Tables: Turn contracts into structured insights
August 15, 2025

Table Fundamentals: Key Features and Benefits
Tables in Robin’s Legal Intelligence Platform provides a fast, structured way to extract key information from contracts at scale. Instead of manually reviewing lengthy agreements, users can generate structured insights in minutes, helping streamline due diligence, compliance checks, risk assessments, and more.
What Are Robin Tables?
Tables are customizable, AI-powered contract analysis. Instead of reading documents line by line, you can use tables to:
- Extract key data points and obligations across one or many contracts
- Summarize and compare terms, risks, or compliance issues quickly
- Categorize information for audits, reviews, and business decision-making
Key Benefits
- Speed & Efficiency: Generate insights in minutes—not hours.

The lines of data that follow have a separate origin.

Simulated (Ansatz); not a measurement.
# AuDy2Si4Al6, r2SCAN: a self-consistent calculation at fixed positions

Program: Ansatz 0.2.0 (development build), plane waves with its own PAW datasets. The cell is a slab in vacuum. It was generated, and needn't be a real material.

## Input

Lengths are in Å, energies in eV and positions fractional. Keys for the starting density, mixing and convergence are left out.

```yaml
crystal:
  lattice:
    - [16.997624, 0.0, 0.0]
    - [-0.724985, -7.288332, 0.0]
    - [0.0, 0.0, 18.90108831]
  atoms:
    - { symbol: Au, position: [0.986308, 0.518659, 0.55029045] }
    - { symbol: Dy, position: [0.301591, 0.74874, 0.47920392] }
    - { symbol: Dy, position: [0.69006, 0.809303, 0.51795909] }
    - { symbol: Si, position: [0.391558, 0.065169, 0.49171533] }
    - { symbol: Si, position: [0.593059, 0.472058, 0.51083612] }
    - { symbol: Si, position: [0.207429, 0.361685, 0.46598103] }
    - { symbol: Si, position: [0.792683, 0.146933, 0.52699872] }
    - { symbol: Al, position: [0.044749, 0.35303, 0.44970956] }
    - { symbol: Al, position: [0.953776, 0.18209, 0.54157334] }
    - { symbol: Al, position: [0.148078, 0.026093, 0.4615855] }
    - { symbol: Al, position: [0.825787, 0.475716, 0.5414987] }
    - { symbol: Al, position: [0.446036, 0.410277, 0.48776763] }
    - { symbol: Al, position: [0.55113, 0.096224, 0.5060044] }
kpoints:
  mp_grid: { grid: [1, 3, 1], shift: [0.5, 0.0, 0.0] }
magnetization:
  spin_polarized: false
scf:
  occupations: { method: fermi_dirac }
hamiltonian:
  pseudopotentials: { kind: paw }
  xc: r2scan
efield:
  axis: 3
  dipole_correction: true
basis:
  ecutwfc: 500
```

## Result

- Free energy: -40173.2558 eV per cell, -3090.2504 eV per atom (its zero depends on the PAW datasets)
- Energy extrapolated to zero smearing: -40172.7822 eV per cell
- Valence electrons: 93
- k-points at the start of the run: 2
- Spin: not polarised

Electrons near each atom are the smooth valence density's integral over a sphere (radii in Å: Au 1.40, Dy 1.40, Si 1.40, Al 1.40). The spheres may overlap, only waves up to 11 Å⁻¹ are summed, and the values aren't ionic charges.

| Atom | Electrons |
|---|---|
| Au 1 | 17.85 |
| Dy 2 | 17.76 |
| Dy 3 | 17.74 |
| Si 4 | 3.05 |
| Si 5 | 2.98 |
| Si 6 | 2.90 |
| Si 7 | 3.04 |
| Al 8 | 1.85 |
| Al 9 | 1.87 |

- Scalability: Analyze a single document or large datasets at once with ease.
- Customization: Use ready-made templates or tailor them to specific contract needs.
- Accuracy & Transparency: Verify outputs with clickable citations linking directly to the original contract.
How to Build a Table
1. Select a Table Type
- Template: Start with a pre-built template designed for common use cases (e.g., Due Diligence, MSA Risk Review).
- Customize a Template: Adjust existing templates to add, remove, or edit prompts based on your needs.
- Create from a Template from scratch: Build your own by selecting topics and adding tailored prompts.
2. Add Prompts & Prompt Names
- Prompts guide the AI to extract relevant contract insights (e.g., “Does the contract require notice before termination?”).
- Prompt Names are sections within your table (e.g., Indemnities, Renewal Clauses, Payment Terms).
3. Choose the right Answer Formats
Robin AI provides multiple answer formats to ensure results are formatted correctly:
- Text (Summary): For short, cited overviews (e.g., explanation of rights or obligations).
- Text (Word or Phrase): For quick references or terms.
- Yes/No: For clear, binary answers.
- Date, Number, Currency, Duration, Percentage: To capture specifics.
- Select/Multi-Select: For standardized responses from a list.
Tip: Use structured answer types when comparing data at scale; use text for more nuanced answers.
4. Preview Answers to refine your prompts
Before running the full table, preview answers in real-time to:
- Adjust prompts for clarity.
- Test different answer formats to ensure the best output format.
- Reduce trial and error when refining tables.
5. Generate and Review the Table
- Run your table on single or multiple contracts.
- Verify outputs with citations linking directly to contract clauses.
- Share reports with internal teams for review and collaboration.
Best Practices
- Write clear, direct prompts Write your prompt as if you were instructing a junior lawyer, your intended output should be clear.
- Leverage answer previews - Iteratively refine your prompts and answer formats before running the full able to improve accuracy and relevance.
- Choose the Right Answer Format – Select structured outputs (Yes/No, numeric values, select options) when sorting and filtering data at scale.
- Verify Results Using Citations - Clickable links help confirm that extracted answers match the original contract language.
- Customize Templates for Repeated Use – Modify prompt set templates to fit your specific contract workflows and ensure consistency across reviews.
- Export to Excel for large-scale projects. Filter and sort results to speed up contract review.
Why Use Tables?
Tables make contract analysis faster, more accurate, and scalable. Whether you’re running a compliance check, due diligence, or risk review, Tables enable every team to extract the right insights without the manual labor.
Quick Start Guide
1. Run Your First Table
- Select your documents and a template, or start from scratch.
- Build out your topics and questions.
2. Check Your Answers
- Review and verify insights using clickable citations.
- Understand what “N/A” means (e.g., if Robin can’t find the answer in your contract).
3. Customize and Improve
- Adjust templates as needed.
- Refine your prompts and choose the right answer types.
For detailed tutorials and more best practices, visit Robin AI University.
If you’re new to Tables, start by exploring a template, preview some questions, and leverage the AI to do the heavy lifting—while you remain in control of every decision.